Of course, there’s the big reveal which we’ve all seen a million times in a dozen different interpretations: when Christine’s curiosity gets the best of her and she unmasks the Phantom as he plays the organ. Though the shock of the scene has been severely blunted do to pop culture, the quality of the Lon Chaney’s make-up holds up magnificently after 80 years. The face, as it was described before the unmasking, was that of a skull’s. Indeed, Chaney’s visage truly does bear a striking and frightening resemblance to that of a skull, with sunken eyes, a missing nose and sharp teeth constantly gnashing at the audience. The Phantom is one of the better cinematic villains from his era, with the mystery behind the creature gradually unfolding and keeping the audience properly hooked. When he first appears he is nothing but a shadow lurking within unseen corridors, next he is a frightening man in an eerie featurless mask, then finally, he is shown as the monster he really is.

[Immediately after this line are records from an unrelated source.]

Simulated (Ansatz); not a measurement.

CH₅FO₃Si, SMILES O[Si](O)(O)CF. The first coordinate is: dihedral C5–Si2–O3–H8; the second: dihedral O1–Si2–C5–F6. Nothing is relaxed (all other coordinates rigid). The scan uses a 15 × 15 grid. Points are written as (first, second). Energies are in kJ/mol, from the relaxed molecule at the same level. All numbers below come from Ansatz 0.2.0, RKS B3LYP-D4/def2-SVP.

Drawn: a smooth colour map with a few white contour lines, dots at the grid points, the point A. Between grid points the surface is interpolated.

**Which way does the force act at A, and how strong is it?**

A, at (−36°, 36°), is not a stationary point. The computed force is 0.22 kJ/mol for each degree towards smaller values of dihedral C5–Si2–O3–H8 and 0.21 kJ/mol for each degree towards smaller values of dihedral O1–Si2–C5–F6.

A subsequent version of the film re-editted in 1929 added color to the Bal Masque sequence, and though some detest the colorization of classic films, I find it truly enhances one of the best moments in the entire film. The Phantom’s costume of the Red Death is made a great deal more sinister in appearance with the addition of blood-red crimson. The scene where he lurks on the statue above Christine and Raoul, spying on the two lovers with his red cape flailing in the wind remains one of the most visually impressive moments in the film and quite honestly my favorite part of the movie.
The original Phantom of the Opera is my favorite version of the story, produced long before Andrew Lloyd Webber would add crazy techno music to the thing. It’s a silent classic which remains just as entertaining today as it was 80 years ago. I can’t possibly give this film anything less than an A.